This Week In Foodservice

Jerry Stiegler aggregates key industry information and provides brief analysis to help foodservice professionals navigate the data.


Technomic Rethinks Refranchising, McDonald's Get Flexible and More

Operators focus on future equipment investments. Despite what appears to be a cloudy overall job picture, foodservice keeps hiring. Technomic says refranchising may not be a good move. These stories plus a whole lot more This Week In Foodservice. 

Foodservice operators remain optimistic about the coming months though perhaps not quite as confident as in previous months. So says the Restaurant Performance Index for May. Based on data collected by the National Restaurant Association, this study shows that 47 percent of the operators expect to have higher sales in 6 months. This marks a 5 percent drop from 52 percent who expected increased sales in the April survey. Only 9 percent of operators expect a sales decline.

The fact that 60 percent of operators report making a capital expenditure for expansion, remodeling and/or major equipment purchase in the last 3 months remains a bright spot for the restaurant industry. This also represents a 4 percent increase from April. Further, 54 percent of operators plan a capital expenditure in the next 6 months.
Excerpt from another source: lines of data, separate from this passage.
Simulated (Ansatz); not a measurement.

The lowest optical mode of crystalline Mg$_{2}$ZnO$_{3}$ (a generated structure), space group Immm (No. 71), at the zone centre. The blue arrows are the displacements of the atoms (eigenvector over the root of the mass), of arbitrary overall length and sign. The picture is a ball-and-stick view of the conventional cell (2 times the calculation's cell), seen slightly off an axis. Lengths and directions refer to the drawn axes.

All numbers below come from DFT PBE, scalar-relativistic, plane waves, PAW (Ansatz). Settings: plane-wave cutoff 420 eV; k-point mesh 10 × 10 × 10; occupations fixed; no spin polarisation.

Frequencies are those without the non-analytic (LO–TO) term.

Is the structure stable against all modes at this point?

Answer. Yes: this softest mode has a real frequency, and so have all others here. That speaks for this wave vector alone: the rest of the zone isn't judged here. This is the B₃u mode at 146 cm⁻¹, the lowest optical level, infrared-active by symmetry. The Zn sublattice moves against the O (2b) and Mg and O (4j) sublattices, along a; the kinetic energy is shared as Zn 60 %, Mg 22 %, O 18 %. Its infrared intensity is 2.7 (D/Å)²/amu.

Considering all the pressures they face – minimum wage increases, revised rules for overtime pay, insurance costs, etc. – it is surprising the RPI continues to show that operators continue to have such a positive outlook.

Economic News This Week

  • The Pending Home Sales Index hit a nine-year high in May with the National Association of Realtors reporting a reading of 112.6, which translates into a 0.9 percent increase.
  • The Institute for Supply Management’s Production Manufacturing Index inched up 0.7 percent in June to a total of 53.8. The New Orders Index recorded a modest increase of 0.2 percent to 56. The Production Index fell 0.5 percent to 54 and the Employment Index rose 3.8 percent to 55.5 percent. Any number in excess of 50 indicates growth in the manufacturing segment.
  • The Institute for Supply Management’s Non-Manufacturing Index grew 0.3 percent to 56 in June. The New Orders Index rose 0.4 percent to 58.3 but the employment index fell 2.6 percentage points to 52.7. Out of 18 industries studied by the ISM, 15 reported growth in June including Accomodations and Foodservice.
  • The Chicago Production Manufacturing Index remained in contraction mode in June. While the Index climbed by 3.2 percentage points, its reading of 49.4 meant it was below the breakeven level of 50.
  • U.S. car and light truck sales remained strong in June with a seasonally adjusted annual selling rate of 17.16 million. This is the first time sales have been more than 17 million for 2 months in a row since 2005.
  • U.S. construction spending rose 0.8 percent in May over April and was up 8.2 percent over May 2014. For the first 5 months of the year construction spending increased 5.9 percent over the same period last year.
  • Initial jobless claims totaled 281,000, an increase of 10,000, for the week ending June 27. The 4-week moving average of claims was 274,750, an increase of 1,000.
  • ADP’s Employment Study reports the private sector added 237,000 new jobs in June. The service sector accounted for 225,000 of the new hires with small businesses (those with fewer than 50 employees) hiring half of the workers overall.
  • The Bureau of Labor Statistics projects the economy added 223,000 jobs in June while reporting the unemployment rate fell to 5.2 percent, a decline of 0.3 percent. The number of long term unemployed fell by 381,000 in June and has dropped by 955,000 in the past year. Economists are troubled by the lack of wage growth as well as the decline in labor force participation, which fell from 62.9 percent in May to 62.6 percent in June as 432,000 people dropped out of the labor force. This puts the labor force participation rate back to the same level as it was in 1977. (For June employment numbers in the foodservice industry, please see article in Foodservice News below.)
  • A bill entitled the “Franchise Bill Of Rights” advanced in the California assembly. The bill requires a terminated franchisee to receive any invested equity unless the termination was the result of a violation of the franchise contract or the law.
  • The Gallup Organization’s U.S. Economic Confidence Index continues to remain negative, meaning more Americans believe the economy is in poor shape than believe it is in good shape. For the past 2 months the index has moved in a very narrow range – minus 5 to minus 9. Actually, these scores are among the higher ones recorded since the Gallup organization began the study in 2008.
  • The Conference Board’s Consumer Confidence Index improved again in June, rising to 101.4. This is up from 94.6 in May, which had shown a modest increase over April. The Present Situation Index rose to from 107.1 in May to 111.6 in June while the Expectations Index showed a substantial jump to 94.6 from the May reading of 86.2.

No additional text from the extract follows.